Important New Information on Aafia Siddiqui's Case - by Stephen Lendman
Numerous previous articles discussed how Washington/Pakistani collusion victimized her. A brief recap explains.
In March 2003, after visiting her family in Karachi, Pakistan, government Inter-Services Intelligence (ISI) agents, in collaboration with Washington, abducted her and her three children en route to the airport for a flight to Rawalpindi. Handed to US authorities, she was secretly incarcerated at one or more prisons, including Afghanistan's Bagram for more than five years of brutal torture and unspeakable abuse.
Bogusly charged and convicted, she was guilty only of being Muslim in America at the wrong time. A Pakistani national, she was deeply religious, very small, thoughtful, studious, quiet, polite, shy, soft-spoken, barely noticeable in a gathering, not extremist or fundamentalist, and, of course, no terrorist.
She attended MIT and Brandeis University where she earned a doctorate in neurocognitive science. She did volunteer charity work, taught Muslim children on Sundays, distributed Korans to area prison inmates, dedicated herself to helping oppressed Muslims worldwide, yet lived a quiet, unassuming nonviolent life.
Nonetheless, she was accused of being a "high security risk" for alleged Al-Qaeda connections linked to planned terrorist attacks against New York landmarks, including the Statue of Liberty, Brooklyn Bridge and Empire State Building, accusations so preposterous they never appeared in her indictment.
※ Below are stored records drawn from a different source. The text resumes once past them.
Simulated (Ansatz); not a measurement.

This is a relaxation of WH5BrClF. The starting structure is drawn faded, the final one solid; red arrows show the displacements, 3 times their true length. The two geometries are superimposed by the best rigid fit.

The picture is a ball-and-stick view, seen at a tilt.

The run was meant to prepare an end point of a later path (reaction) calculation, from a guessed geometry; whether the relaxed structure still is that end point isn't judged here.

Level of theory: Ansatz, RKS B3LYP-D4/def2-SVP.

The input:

The DOJ's more likely interest was her connection through marriage to a nephew of Khalid Sheikh Mohammed (KSM), the bogusly charged 9/11 mastermind who confessed after years of horrific torture. US authorities tried using them both - to coerce KSM to link Siddiqui to Al Qaeda, and she to acknowledge his responsibility for 9/11 - something she knew nothing about or anything about her distant relative.
Her trial was a travesty of justice based on the preposterous charge that in the presence of two FBI agents, two Army interpreters, and three US Army officers, she (110 pounds and frail) assaulted three of them, seized one of their rifles, opened fire at close range, hit no one, yet she was severely wounded.